“Hello, Bookstore.” That’s how Matthew Tannenbaum answers the phone a dozen times a day at his independent bookshop in Lenox, Massachusetts, always with the same gentle, curious voice. (He’s an old hippy; you could imagine him played by Mark Rylance in the movie of his life.)
Booklovers will instantly feel at home in this documentary and in Tannenbaum’s store – a warm inviting hang-out, a little shabby with comfy armchairs to settle down in, children curled up on the floor noses in books. It’s clearly a bookshop full of discoveries, one of those you pop into for a browse and walk out lugging a carrier bag full of books. There’s even a wine bar in the corner, Get Lit, opened by Tannenbaum in memory of a wine-loving Czech friend who’d escaped the Nazis, then lived to the age of 90.
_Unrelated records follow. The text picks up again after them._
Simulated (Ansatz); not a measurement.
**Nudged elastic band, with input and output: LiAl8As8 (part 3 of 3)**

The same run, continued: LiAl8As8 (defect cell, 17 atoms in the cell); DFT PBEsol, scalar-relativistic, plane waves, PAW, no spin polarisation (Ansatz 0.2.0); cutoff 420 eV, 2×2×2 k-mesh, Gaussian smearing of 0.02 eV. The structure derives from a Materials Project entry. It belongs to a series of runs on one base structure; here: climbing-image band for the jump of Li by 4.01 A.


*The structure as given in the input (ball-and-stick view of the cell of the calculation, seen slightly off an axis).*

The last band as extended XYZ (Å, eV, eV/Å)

The unhurried fly-on-the-wall film-making here – a little in the style of Frederick Wiseman – captures the gentle rhythms and flow of life in the store. There’s a stool on the customer side of the till. Tannenbaum seems to spend chunks of the day sat down chatting about books and life with his regulars. He’s not remotely standoffish, just as happy to find someone a “page turner” as a work of earth-shattering literature. His two adult daughters stop by with lunch in Tupperwares. We learn that he raised them as a single dad after his wife died when they were little; all the love, care – and food – is coming right back to him now that they are grown up.
The store is Tannenbaum’s life but it doesn’t make a penny. One of his employees, a guy in his 20s, gently wonders if there is a better way to deal with the invoices landsliding over the desk in the office. “An app or something?” he suggests; Tannebaum smiles wryly. “Conceivably there is a better way to run a business.”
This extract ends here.